Many peer-to-peer networks identify data by what it is and not where it is. This is called content addressing. Content-addressed data is not tied to a single host. Any node that downloads the data is capable of hosting it. Multiple nodes can host the same data simultaneously. If one host goes offline, the data is still accessible on other hosts. The data is available until all hosts go offline and the likelihood of this happening decreases as the number of hosts grow. Meanwhile, the address of the data remains the same. Links to the data do not break when the location of the data changes.
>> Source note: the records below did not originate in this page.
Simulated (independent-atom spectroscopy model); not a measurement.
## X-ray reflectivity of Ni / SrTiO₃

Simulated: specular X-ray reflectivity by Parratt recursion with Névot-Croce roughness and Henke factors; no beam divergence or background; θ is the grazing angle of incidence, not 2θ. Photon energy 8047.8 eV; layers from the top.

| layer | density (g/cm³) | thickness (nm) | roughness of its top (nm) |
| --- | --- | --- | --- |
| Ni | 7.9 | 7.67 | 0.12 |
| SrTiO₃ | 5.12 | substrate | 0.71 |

For these reasons among others, peer-to-peer networks have recently been celebrated as a remedy to the “information silos” and “walled gardens” of the contemporary world wide web. These terms broadly describe conditions on a client-server network where data is stored in a closed system and access to the data is controlled. Publicly-funded research published behind a paywall is a common example. Personal data that can’t be extracted from a social media platform is another example. In both cases, the data is not directly exposed to the public. The public must go through a controlling authority to access the data and access occurs under terms set by that authority. This control is possible because client-server networks use the location of a host to identify the data. Location addressing ties data to its host and whoever controls the host controls the data. This kind of control is harder to achieve on a peer-to-peer network because the data is not identified by or tied to a location. If a host tries to control access to the data, a client can route around this host and access the same data at another location. The intent is to embed the ideal of openness in the network architecture by making it much harder (perhaps impossible) to own publicly accessed data.
Better availability on peer-to-peer networks does not guarantee availability. Given a valid address, a client can wait eternally for a host to connect to the network. In my experience with Bittorrent, this is not uncommon. I rarely pirate movies because the movies available to download are often not the movies I want to watch. A torrent for a Canadian documentary is useless if I can only locate peers seeding the latest Hollywood blockbuster. What I actually watch is often a compromise between my tastes and what is available to download. That is because resources in greater demand are more likely to have multiple hosts. As the number of hosts grows in some rough proportion to the demand, the popular resources generally enjoy greater availability.
My primary concern is that this effect could distort the peer-to-peer web through a process that resembles natural selection: available resources will be those that have proven their fitness, either organically through propagation to a large number of peers or artificially, by location on a small number of resilient hosts, e.g. a VPS. Inevitably, the availability of data will be decided to some degree by patterns of selective downloading and hosting. Some data will be selected simply because it is the easiest to access, just as I have often chosen to pirate movies that are fast to download instead of movies that interest me. When I choose to seed these movies after downloading, as I routinely do, then that data has propagated to another host simply because it was the most available to begin with. As the pattern self-reinforces, the network can become weighted towards and amplify the bias of its users, especially the bias that informed the earliest selections. However this compares to the client-server web of today, it is inconsistent with the egalitarian ideal of free information that the peer-to-peer web is intended to manifest. Like the virulent echo chambers that have emerged on social networks, a web based on such a network could become more a tool for confirming bias than for deepening understanding. If the peer-to-peer web does not take steps to ensure general rather than selective availability, the silos of information will only be replaced with silos of subjectivity.